Jakob Chychrun and Matt Roy have combined to form a dominant defense pairing this season: ‘They’ve been very, very effective right from jump street’

The Washington Capitals are a team primarily built from the back, with a defense corps among the best in the NHL. A major part of that group this season has been the dominant second pairing of Jakob Chychrun and Matt Roy. With the two on ice during five-on-five play, the Capitals have scored 18 goals and allowed only 4.

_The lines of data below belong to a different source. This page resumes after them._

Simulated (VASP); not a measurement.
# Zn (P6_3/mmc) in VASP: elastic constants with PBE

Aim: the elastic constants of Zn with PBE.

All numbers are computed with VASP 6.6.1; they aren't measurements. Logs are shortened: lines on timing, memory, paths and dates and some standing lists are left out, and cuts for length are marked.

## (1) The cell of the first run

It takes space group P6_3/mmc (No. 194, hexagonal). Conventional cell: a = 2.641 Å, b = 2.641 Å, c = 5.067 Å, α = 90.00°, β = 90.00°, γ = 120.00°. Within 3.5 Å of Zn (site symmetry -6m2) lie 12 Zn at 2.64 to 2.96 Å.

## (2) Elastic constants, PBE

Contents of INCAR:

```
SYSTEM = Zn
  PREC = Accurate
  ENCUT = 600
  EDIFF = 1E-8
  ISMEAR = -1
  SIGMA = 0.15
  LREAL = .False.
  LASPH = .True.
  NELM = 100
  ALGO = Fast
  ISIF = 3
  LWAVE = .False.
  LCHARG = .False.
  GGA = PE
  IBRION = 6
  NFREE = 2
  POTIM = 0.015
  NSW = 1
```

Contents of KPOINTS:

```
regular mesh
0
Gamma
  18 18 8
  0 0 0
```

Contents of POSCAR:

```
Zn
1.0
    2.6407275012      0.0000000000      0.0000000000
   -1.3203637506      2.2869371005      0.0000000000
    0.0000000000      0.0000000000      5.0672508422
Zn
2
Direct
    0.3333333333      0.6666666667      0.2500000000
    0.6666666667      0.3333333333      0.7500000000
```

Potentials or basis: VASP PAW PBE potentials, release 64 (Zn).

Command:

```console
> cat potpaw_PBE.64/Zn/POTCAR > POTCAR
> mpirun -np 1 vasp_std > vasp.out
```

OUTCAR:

Chychrun and Roy both joined the Capitals last season, and while they now seem like a match made in heaven, the two were unable to build fast chemistry during the 2024-25 campaign. Caps head coach Spencer Carbery went back to the drawing board with the pair this preseason, hoping to develop more cohesion between the two, and that process has paid near-immediate dividends.
“I talked to both guys before the season, asked them, ‘How do you feel with one another?’” Carbery said Wednesday. “This is when we weren’t going with that pair to start. ‘Why do you think it didn’t work? What could we do in the future if we potentially went to that pair?’ So I got some interesting insight from them personally. Because sometimes you watch the film or you read the numbers, but your best source is to go to the guys and ask them how they feel on the ice. ‘Is there anything that sticks out of why we’re successful or why we aren’t?
“And so I got some interesting insight from them. I can’t remember when exactly we went to the pair. We were playing Chychy at the beginning, you remember, with Riemer a lot, and felt like if we could get him into a spot where he’s got a real comfortable partner with Matt Roy, felt like it kind of solidified our top four.”
In 153:58 of five-on-five ice time together last season, the pairing saw 47.8 percent of shot attempts, 48.6 percent of expected goals, 53.6 percent of scoring chances, and 48.4 percent of high-danger chances. The Capitals were also out-scored 10-8 during those minutes.
This year, they have completely flipped those results around in 217:04 of joint five-on-five ice time, owning 60.7 percent of shot attempts, 65.3 percent of expected goals, 60.5 percent of scoring chances, and 64.6 percent of high-danger chances.
“Kudos to those guys because they’ve been very, very effective right from jump street on them getting together,” Carbery said. “I think they’ve built some good chemistry. I think some of the things that we pointed out and talked about, I think they’ve taken to heart and really paid attention to. They’ve sort of made some adjustments and done a real good job.
“A lot of credit goes to both of those guys, because Matt Roy flies under the radar where Chychy gets a lot of the accolades, the goals, the assists, the power play time, where Matt Roy has done an excellent job this year, not only in his role of being a really good effective puck mover and defender, but also enabling Jakob Chychrun to be as productive offensively as he has.
As Carbery indicates, Roy’s more stay-at-home style has allowed Chychrun’s elite offensive ability to flourish, as he ranks third among all NHL defensemen in overall scoring with 22 points and tied for first in goals with 9. Chychrun is on pace for 75 points (31g, 44a) over a full 82-game slate, which would smash the career-high 47 points (20g, 27a) he recorded last season.
Roy’s role with the Capitals has grown in his second season with the team, with his ice time rising to over 20 minutes per game (20:26). Most of that increase comes via an expanded role on the penalty kill, where he’s playing 2:17 of shorthanded ice time per game, fourth-most on the Caps.
The two defenders will pair up again on Friday night when the Capitals host the Toronto Maple Leafs.